A 22-year-old Jamestown man faces 25 years in prison after accepting a plea offer in Chautauqua County Court on Thursday.
Eric Chant was accused of stealing a van from a car lot in the town of Pomfret, driving to Jamestown and taking a 12-year-old girl from her home on Aug. 12, 2011. The girl was driven to Scott Hill Road in the town of Poland before she managed to escape. At some point, the girl was able to convince Chant to let her out of the van, at which point she ran until she was able to get to safety and notify the police. Chant was at the Chautauqua County Jail on unrelated charges when he was named as the suspect in the case.

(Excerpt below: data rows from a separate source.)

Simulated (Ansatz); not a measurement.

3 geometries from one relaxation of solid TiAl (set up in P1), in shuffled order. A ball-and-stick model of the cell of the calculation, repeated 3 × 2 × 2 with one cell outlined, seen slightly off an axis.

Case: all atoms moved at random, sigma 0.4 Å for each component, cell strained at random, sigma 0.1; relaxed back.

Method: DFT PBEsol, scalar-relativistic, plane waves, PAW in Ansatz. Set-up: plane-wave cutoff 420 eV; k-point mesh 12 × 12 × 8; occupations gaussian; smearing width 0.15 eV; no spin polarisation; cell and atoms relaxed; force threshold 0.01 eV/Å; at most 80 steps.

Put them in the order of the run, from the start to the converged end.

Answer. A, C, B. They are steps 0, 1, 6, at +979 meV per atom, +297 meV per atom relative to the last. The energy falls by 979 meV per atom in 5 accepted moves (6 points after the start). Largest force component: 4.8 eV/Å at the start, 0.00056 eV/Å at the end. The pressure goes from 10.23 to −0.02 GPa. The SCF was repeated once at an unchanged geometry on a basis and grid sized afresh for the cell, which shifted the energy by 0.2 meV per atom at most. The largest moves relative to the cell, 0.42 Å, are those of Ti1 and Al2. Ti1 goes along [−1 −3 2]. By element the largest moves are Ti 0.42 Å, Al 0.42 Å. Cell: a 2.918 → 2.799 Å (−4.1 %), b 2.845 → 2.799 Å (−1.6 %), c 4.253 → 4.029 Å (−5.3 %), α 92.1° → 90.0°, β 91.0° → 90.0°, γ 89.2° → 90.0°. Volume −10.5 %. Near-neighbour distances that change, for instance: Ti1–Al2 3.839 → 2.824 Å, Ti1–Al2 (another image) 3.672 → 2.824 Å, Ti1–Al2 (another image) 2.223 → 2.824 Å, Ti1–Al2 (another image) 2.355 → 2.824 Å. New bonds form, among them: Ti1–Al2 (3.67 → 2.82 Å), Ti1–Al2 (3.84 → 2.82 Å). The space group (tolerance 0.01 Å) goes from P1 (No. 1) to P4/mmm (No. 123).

The trial, which was saddled with setbacks in the jury selection process, officially began Thursday. Before either side read their opening statements, the defense agreed to a plea deal that had been presented by David Foley, Chautauqua County district attorney. The plea deal, which was offered in part to spare the victim from having to testify, was also put on the table once evidence came to light that an officer of the Jamestown Police Department had mishandled evidence related to other cases.
"We had an ongoing conversation with the victim and the victim's family, and they indicated that if we could get a plea deal, they would be happy with that," Foley said. "Furthermore, my office was notified by an independent source that an officer of the Jamestown Police Department was, at one time, mishandling evidence. That impacts his veracity as well as the evidence in the case. We don't believe that the officer tampered with any evidence in this case, but it still creates issues.
As a condition of the plea offer, Chant plead guilty to one count of first-degree rape, a class B felony. Chant was also originally charged with felony predatory sexual assault against a child, a second count of felony first-degree rape, one count of felony second-degree kidnapping and felony second-degree burglary, but these charges were not pursued in the plea offer. The Hon. John T. Ward, Chautauqua County Court judge, agreed to accept the plea offer in order to avoid the victim having to take the stand and relive the event.
According to Ned Barone, public defender, in any criminal matter, one of the fundamental rights that every client has is to choose whether or not to accept a plea offer. Any and all plea offers that are received in a case are discussed with the client. Barone said he believes the biggest reason Chant accepted the plea offer was that the most serious charge of sexual predatory behavior was dropped. Sexual predatory behavior carries a possible sentence of 25 years to life.
"The charge that he plead to was one of the lesser charges," Barone said. "There's a guarantee of a determinate incarceration, a definite sentence. We spent months preparing for this trial, including three weeks of jury selection. We were very happy with the jury selection in the end of this case. We were all set to go today, but again, the offer was there. We were told that if it wasn't accepted before opening statements that it would be withdrawn. It wasn't a strategic move on our part, we were prepared to go for however long it took, but this was just the way that everything unfolded. The other thing in a case like this, everyone involved is young. There's never a winner in this type of situation, which makes this a very difficult type of case."
According to Foley, he had been very mindful of the case when speaking to the victim and her family.
"After notifying the victim, she seemed pleased with the outcome. It is bittersweet when you go this far and you're ready to proceed, though. It's a little anti-climactic," he said.
Bob Chant, Eric Chant's father, was also at Thursday's hearing and said he had mixed emotions about the outcome of the case.
"I personally would've taken it all the way to the trial," he said. "I think that he was concerned with the possibility of a life sentence. I'll go to my grave thinking that my son was innocent. Personally, I don't think that he was ever going to get a fair trial. What ever happened to innocent until proven guilty? It never even felt like that was an option during this case."
Chant will be sentenced Nov. 19. He faces 25 years in prison as well as 20 years post-release supervision.
The officer from the Jamestown Police Department accused of mishandling evidence has been placed on administrative leave. Foley and the Jamestown Police Department will hold a news conference at 1 p.m. today to discuss the issue.